Mutton, Gilded Balloon
Star rating: ***
Head Over Wheels, C Too
Star rating: *
Xenu is Loose! The Musical!, C
Star rating: **
The modern world provides plenty of fodder for satire, particularly in the areas of instant stardom, religion and personal hang-ups. Mutton, the newest show from Liberated Theatre, gives us the story of three over-the-hill former pop stars looking to give success another try.
Chix, as the band was known during its one-hit-wonder days, were famous for their thrusts and the "point and pout". Now the ladies are a bunch of forty-somethings who meet in a bar and remember the good times. Red is eager to get on the comeback bandwagon, as is Nuala, but Shelagh, with her jazz career in place, doesn't want to budge.
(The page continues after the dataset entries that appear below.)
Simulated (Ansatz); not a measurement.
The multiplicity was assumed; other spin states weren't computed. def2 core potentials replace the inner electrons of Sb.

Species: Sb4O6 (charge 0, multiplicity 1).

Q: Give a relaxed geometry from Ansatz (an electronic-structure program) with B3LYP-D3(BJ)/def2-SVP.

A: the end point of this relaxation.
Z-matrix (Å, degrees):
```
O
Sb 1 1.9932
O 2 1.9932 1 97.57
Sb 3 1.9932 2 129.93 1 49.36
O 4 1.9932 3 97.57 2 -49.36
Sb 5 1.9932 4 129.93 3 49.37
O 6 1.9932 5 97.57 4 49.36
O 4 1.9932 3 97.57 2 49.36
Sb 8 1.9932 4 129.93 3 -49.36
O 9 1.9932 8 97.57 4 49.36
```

The performances are solid and the characters fully realised, and there are plenty of world-weary laughs as the women's egos and ambitions clash over their shared past and fractious future. There are some out-of-place moments as tempers flare and violence rears its head, but Mutton is a clever look at how the get-famous-now world has affected three women who should have known better.
Head Over Wheels, by Morpheus Productions, presents seven friends in university exam flux as they battle bad relationships, unrequited love, grooming problems, disability misconceptions and lust in the face of religion.
The short show is packed with songs and short on story building, and each character is given a problem so broad as to render everyone a lifeless stereotype.
The songs serve as the characters' consciences, allowing them to bellow out their interior turmoil. The trouble with this is that so much is said in the music that not much is left for the dialogue, as when one pink-shirted character reveals to the audience that he's gay, only to have it limply revealed to his friends later in the show. There is some half-hearted singing, and the whole show adds up to just one or two interesting moments.
Xenu is Loose! The Musical! follows the plight of Jen, a not-quite-convert to Scientology as she is charmed and seduced by a handsome member of the church during her initial tour. Meanwhile, Xenu has escaped from his native planet and has murder in mind.
The characters at the church are good at the smooth, reassuring Scientology-speak, and Xenu is great fun as the preening, speechifying, killing machine, but there are plenty of missed opportunities here for some great satire. More focus is put on the music than on skewering the iniquities of the church, and it really feels as if Collapsible Theatre Company has more in the way of musical ideas than script ideas. The songs, though expertly performed, are just too numerous and the whole show could have been much better if treated as an hour of laughs rather than 60 minutes of song.